Protestant vs Evangelical Catholic

Why does the Catholic Church view us as non Catholics , the Protestants , Lutheran , reformed , Adventist ,Anglican , etc , are seperate , distinct denominations ( as they shouldn’t unite ) within a Evangelical Catholic branch of the catholic church stripped of errors, I would also argue the eastern, and oriental churches to be distinct denominations of an Orthodox Catholic branch . This is the veiw of the reformers , and the church fathers , and the creeds , the denominations shouldn’t unite because truth cannot be compromised, but the Catholic Church should be defined as three branches , made of multiple distinct churches .:cool:

Well, from my perspective you have stated very clearly the basic incoherence of the Protestant position:p

You are in one breath demanding that the Catholic Church recognize you as Catholic and claiming that your church is “stripped of errors”–i.e., that Catholicism has errors that justify separation from it.

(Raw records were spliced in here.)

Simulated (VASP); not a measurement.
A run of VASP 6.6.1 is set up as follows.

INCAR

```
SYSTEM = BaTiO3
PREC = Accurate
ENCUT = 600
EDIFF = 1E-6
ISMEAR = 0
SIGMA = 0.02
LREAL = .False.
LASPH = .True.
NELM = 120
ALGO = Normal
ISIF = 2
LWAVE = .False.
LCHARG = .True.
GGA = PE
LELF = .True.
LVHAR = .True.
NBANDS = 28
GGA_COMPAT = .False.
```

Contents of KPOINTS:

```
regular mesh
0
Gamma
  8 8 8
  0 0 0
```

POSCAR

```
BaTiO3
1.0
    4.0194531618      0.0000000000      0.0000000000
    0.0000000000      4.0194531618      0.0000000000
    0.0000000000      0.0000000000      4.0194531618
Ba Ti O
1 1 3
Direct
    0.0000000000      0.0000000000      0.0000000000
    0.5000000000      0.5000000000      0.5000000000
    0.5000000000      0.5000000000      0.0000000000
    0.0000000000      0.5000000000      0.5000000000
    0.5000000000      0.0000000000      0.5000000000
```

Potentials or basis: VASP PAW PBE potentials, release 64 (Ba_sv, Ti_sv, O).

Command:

That’s not a coherent position or one worthy of respect.

If their errors justify separation, then they are not truly Catholic. If they don’t, then we are not. It really is as simple as that.

Edwin

My 2 cents:

The CC explains, defends, and practices 1 belief system.

Setting another Christian church that doesn’t explain, defend and practice that same ‘Christianity’ into Catholicism would require the Catholic Church to change it’s definition.

If the Catholic Church could change it’s definition, it wouldn’t be the Catholic Church.

If I remember properly, someone once mentioned the untimely death of a few of the bad popes on the eve of some drastic change announcement.

Said policy change(s) went the same direction.

Ok , first I suggested it , not demanded, second , I wasn’t suggesting Union , but that Catholicism is composed of branches which are composed of denominations , the Catholic Church is a true part of Christ s church , we just believe it has errors to correct , that’s what we did , but just because we disagree with each other doesn’t make us heretical, nor less catholic , it means our denominations belong to different branches . Impaired cummunion , each keep its own distinct doctrines, and beliefs as part of the One Holy Catholic Church.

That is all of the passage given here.